All fine, except that I said that since all three gears are the same size, they must each have radius 1/3. Wrong. They must have radius 1/4, as the diagram above should make clear: from the center of the left knob to the rightmost edge of its gear is one radius; the width of the middle gear is two radii, not one, and from the edge of the right gear to the center of its knob is the fourth radius. Since the total of four radii is 1, each radius must be 1/4. Oops.

This wrecks the rest of the details of my other article. Since we were already including gears of size 1/2 and 1/3, I reasoned, we can throw in a gear of size 1/6 and get some new behaviors from the 1/2 + 1/3 + 1/6 combination. The corresponding combination for 1/2 and 1/4 is 1/8:

And this gets us lines of slope 2, or, reversing the order of the gears, 1/2.

So what next? The calculations are a bit less obvious than they were back in the happy days when I thought that installing two gears of size p and q left space for one of size 1-(p+q). It's tempting to consider a radius-1/3 gear next, since it's the simplest size I haven't yet installed. But to mount it on the knobs along with a size-1/2 gear, we need to include a size-1/12 gear to go in between:

This produces a 2/3 or 3/2 gear ratio.

Once we have the size-1/12 gear, we can mount it with the size-1/4 and size-1/3 that we already had:

Well, you get the idea. I probably would not have gone on so long, but I was enjoying drawing the diagrams. I used linogram, which rocks. it's almost exactly the diagram-drawing program I've always wanted; expect an article about this next week sometime.

Sun, 12 Nov 2006

Etch-a-Sketch
I've always felt that the Etch-a-Sketch is a superb example of a toy that doesn't do as much as it could.

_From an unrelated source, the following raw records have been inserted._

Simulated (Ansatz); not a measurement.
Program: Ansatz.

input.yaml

An Etch-a-Sketch is a drawing toy invented in 1959 by Arthur Granjean and marketed by the Ohio Art company since shortly afterward. It looks superficially like a flat-screen television with two knobs.

The underside of the screen (that is, the inside surface) is coated with a fine aluminum powder. Also under the screen is a hidden stylus. One knob moves the stylus horizontally, the other vertically. As the stylus moves, it scrapes the aluminum powder off the screen, leaving behind a black line. If you hold the Etch-a-Sketch upside-down and shake it, the powder again coats the screen, erasing the lines.

It is very easy to draw horizontal and vertical lines, but very difficult to draw diagonal lines. (Wikipedia says "Creating a straight diagonal line or smoothly curved line with an Etch A Sketch is notoriously difficult and a true test of coordination.") So although extremely complex drawings can be made with an Etch-a-Sketch:

(Etch-a-Sketch drawing of Albert Einstein by Nicole Falzone)

Most people can only produce something like this:

As a child, I had an Etch-a-Sketch. I did get some entertainment out of it by figuring out how it worked: if you manipulate the knobs to remove the aluminum powder from a large part of the screen, you can see the stylus inside. But for the most part I found it frustrating and disappointing. As an adult, I still find it so.

But it needn't be so. The most frustrating thing about the Etch-a-Sketch, I think, is that its potential has not yet begun to be unlocked.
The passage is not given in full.